Halloween 2022: The Tonewood Incident

Chistopher

malapterurus electricus tonewood instigator
Yesterday I was being a dummy and tried to raise the action on the left side of my flush-mounted Floyd Rose equipped guitar. This obviously makes the bridge not sit flat, and thus it is "half-floating" and doesn't have a solid connection to the body and it caused a bunch of tuning issues.

As any God-fearing man, I don't believe in this tonewood nonsense. But maybe it's the ghouls and goblins that rain down upon us on October 31st, but when I fixed it and gave it a more solid mechanical connection to the body of the guitar, it seemed to have a noticeable shift in tone. The weird thing is the apparent tone change didn't line up with what it's supposed to according to the tonewood rules. Again, maybe I'm making this up, but with the more mechanically solid connection, it seemed to have less bass and a clearer lower midrange. Which is odd because the acoustic guitar of the tone is very dark with an average amount of bass. It did not appear to effect the higher end of the frequency spectrum.
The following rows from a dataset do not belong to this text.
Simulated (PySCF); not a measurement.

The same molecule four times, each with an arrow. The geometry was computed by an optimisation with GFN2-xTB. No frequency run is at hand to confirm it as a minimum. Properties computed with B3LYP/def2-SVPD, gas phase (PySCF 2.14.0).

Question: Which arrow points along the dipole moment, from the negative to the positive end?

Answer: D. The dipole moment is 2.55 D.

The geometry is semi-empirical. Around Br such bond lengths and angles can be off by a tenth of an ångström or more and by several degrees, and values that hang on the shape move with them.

Must be ghosts or something.
 
I wasn't there to hear the effect, but the clearer lower midrange could have upstaged any bass. It's all relative, and when something sticks out, there's a tendency to perceive all the other frequencies as less, even if they are the same as they were.

Coupling string vibrations to wood, chambered surfaces, etc. does have an effect. Just touch the headstock of your guitar to the wall and strum the strings, then tell us what you hear different.
 
I wasn't there to hear the effect, but the clearer lower midrange could have upstaged any bass. It's all relative, and when something sticks out, there's a tendency to perceive all the other frequencies as less, even if they are the same as they were.

Coupling string vibrations to wood, chambered surfaces, etc. does have an effect. Just touch the headstock of your guitar to the wall and strum the strings, then tell us what you hear different.

Mostly what I hear is the strings detuning from the neck being pushed up against a wall. But it's funny ive tested that theory by clamping a textbook to a Telecaster. It probably wasn't the most controlled experiment, but I don't remember a meaningful difference.

By clearer midrange, I meant less lower midrange garbling up my sound.
 
There's a tonal different between a floating bridge and a bridge that is making hard contact with the rest of the guitar body. When a bridge is floating, it moves a little bit as you play and this movement eats some of the vibrations from the strings. When it's decked or blocked, a trem is much more solid so will transfer the vibrations from the body and neck a little bit better.

As far as tonewood goes, you can't tell what a guitar will sound like by knowing the species of wood that is used to build it. There's too much variability from piece of wood to piece of wood. The brightest guitar I've got is a solid mahogany body. I have a maple neck/fretboard guitar on alder that is dark and mid-rangey. Different pieces of wood may sound slightly different though depending on density and the structure of the wood - although I think that this effect is most noticeable with the neck usually.
 
I'm still not sold on tonewood though. The acoustic tone of this guitar is not unlike a jazz box, but when plugged in, the 15k A2 bridge pickup and 18k A3 neck pickup make it sound fairly balanced.
 
I'm still not sold on tonewood though. The acoustic tone of this guitar is not unlike a jazz box, but when plugged in, the 15k A2 bridge pickup and 18k A3 neck pickup make it sound fairly balanced.

Pickups, amp, and speaker all make way more of a difference to the sound of a guitar than the wood.
 
Definitely, I don't understand how the wolfgang pickups manage to do what they do. Especially the neck pickup. It almost sounds like the guitar has two bridge pickups.
 
There's a tonal different between a floating bridge and a bridge that is making hard contact with the rest of the guitar body. When a bridge is floating, it moves a little bit as you play and this movement eats some of the vibrations from the strings. When it's decked or blocked, a trem is much more solid so will transfer the vibrations from the body and neck a little bit better.

Yeah. On my Floyd guitar I regularly jam a block of wood in cavity to anchor the trem. Changes the sound slightly (a little fatter) and changes the feel tremendously (attack is way faster/harder)

Same on my Strat knockoff.

On my old MIA Strat though, no difference in tone or feel when I blocked the trem with the same chunk of wood.
 
Probably because Strat bridges rest up against the body, and Floyds usually only contact the guitar off of two tiny pivot points.